The test specifications for military and commercial goods are very different, with much of the consumer range having pre-defined specifications based on the IEC 60068 standard, which makes the testing requirements very predictable.

For aerospace and defence, the scope of testing tends to be much wider and following different sets of criteria, such as the DO-160 standard from the RTCA (Radio Technical Commission for Aeronautics), which specifies environmental testing requirements including shock, vibration, icing and others.

Testing often involves larger sub-systems such as landing gear or refuelling probes and can involve complex fixturing to ensure the mounting of the sub-system on the vibration table represents the conditions and load vectors which would be seen in normal service.

The case for outsourcing

For many organisations, the cost of shock and vibration testing equipment and the control systems that run it plus the need to employ or train staff to operate it and understand the results is in itself a significant barrier to performing in house testing. In addition, UKAS accreditation would need to be awarded in many circumstances for the results of the testing to be valid.
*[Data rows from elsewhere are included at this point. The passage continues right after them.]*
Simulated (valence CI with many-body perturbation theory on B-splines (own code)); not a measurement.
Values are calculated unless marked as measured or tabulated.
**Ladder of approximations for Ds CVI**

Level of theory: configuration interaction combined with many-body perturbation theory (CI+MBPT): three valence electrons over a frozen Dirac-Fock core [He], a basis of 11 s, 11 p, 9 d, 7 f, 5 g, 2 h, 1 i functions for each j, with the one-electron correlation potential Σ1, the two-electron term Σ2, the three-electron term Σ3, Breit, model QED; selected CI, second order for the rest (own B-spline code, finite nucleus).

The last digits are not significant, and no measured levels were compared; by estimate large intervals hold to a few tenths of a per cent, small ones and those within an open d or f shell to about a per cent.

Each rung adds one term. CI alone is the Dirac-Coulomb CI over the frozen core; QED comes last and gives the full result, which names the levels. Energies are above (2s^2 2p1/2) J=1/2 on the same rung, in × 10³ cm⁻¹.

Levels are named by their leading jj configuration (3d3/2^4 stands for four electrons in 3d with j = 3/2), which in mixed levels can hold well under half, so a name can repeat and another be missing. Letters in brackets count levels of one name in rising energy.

A clear advantage of using an organisation like TUV SUD is that it offers the complete package, with a fully equipped testing laboratory and qualified staff who can carry out a full suite of testing and issue a UKAS report at the end of it. One point of contact at the company looks after the whole process from receiving the test specifications to providing the results at the end of the project.

Early involvement

Whilst many of TUV SUD’s clients provide standard test specifications or ones that have been created using a vibration profile of real-world environmental conditions, there is often a need for the consultancy team to become involved in analysis, adjustments of specifications and making recommendations at the early stages of product development to prevent problems emerging later. TUV SUD was involved in the early development stages of the Airbus A320 landing gear and the Thrust SSC world land speed record contender.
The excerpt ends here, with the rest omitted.